Constellio is an open source search engine based on Apache Lucene/Solr. I really like Constellio. The search results are relevant, the admin system works great and they support several search filters to interact with the search results. Unfortunately I am experiencing a bug that’s files up the disk every 3-4 days making the application crash. This make me question how mature the system really is.
You can try a demo of Constellio online here.
Search result page
Constellio has a classic looking search result page. Constellio also supports several filters, you can use to restrict your search documents based on document language, tags, document type and last modified date.
Hits has a title or url at the top, three lines of hillited text extract and then the url at the bottom.
Constellio automatically categorize documents to help you navigate of unstructured content.
Constellio has a good web based administration interface.
Overview of collections
Setting up a new crawl
Status for crawling
Constellio has a cool status function that show you the latest crawled and indexed pages in real time.

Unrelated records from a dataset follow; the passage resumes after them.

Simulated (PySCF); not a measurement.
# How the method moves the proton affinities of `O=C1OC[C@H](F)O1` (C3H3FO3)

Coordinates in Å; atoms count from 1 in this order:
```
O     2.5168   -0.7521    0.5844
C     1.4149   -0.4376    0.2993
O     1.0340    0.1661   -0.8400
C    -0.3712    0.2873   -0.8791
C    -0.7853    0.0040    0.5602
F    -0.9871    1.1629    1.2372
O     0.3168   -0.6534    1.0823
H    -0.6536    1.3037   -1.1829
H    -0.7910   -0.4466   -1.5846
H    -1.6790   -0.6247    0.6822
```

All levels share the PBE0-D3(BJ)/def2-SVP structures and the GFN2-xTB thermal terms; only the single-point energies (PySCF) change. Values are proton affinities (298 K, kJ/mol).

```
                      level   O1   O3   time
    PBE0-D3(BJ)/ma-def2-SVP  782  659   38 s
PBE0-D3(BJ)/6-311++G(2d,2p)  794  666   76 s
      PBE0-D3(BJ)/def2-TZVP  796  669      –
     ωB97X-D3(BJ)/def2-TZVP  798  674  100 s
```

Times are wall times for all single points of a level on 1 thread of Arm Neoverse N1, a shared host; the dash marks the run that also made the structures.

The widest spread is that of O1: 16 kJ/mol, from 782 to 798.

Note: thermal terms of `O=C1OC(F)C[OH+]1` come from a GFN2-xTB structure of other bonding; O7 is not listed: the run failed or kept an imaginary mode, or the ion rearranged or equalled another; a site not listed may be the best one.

I installed it on a wm client with 8 GB disk space. It did run out of space after 12 182 files crawled. The web gui reports “INDEX SIZE ON DISK : 208.77 MB”, but uses 4,9 GB ( 1.7G in constellio/tomcat/temp and 3.2G in constellio/tomcat/webapps ). Did try to delete all the indexed files by cliking the delete all button for that collection, but that didn’t do anything, except logging me out of the admin gui.
I also experienced several timeouts, and the crawler wold stop to crawl at about 20 000 documents.
After conacting Constellio support i found out that Constellio can have some issues with large data sets when one uses the default configuration. I was advised to do he following changes to resolve the problems with timeouts and crawler stopping:
1) Change the database engine. As default Constellio uses the Derby database, but can be configured to use MySQL insted.
2) Increase the maximum heap size the Java virtual machine can use from 1024mb to 2048mb by setting -Xmx2048m in the start_constellio.sh file .
After thus changes I was able to crawl the test sets successfully.
Unfortunately constellio/tomcat/temp is still being filled up with temporary files. This will eventually filled up the whole disk, and make Constellio stop responding, making it necessary to manually remove the temporarily files and restart Constellio ( sometime the whole server, thus a lot of Linux services don’t handle the that the disk is full either ).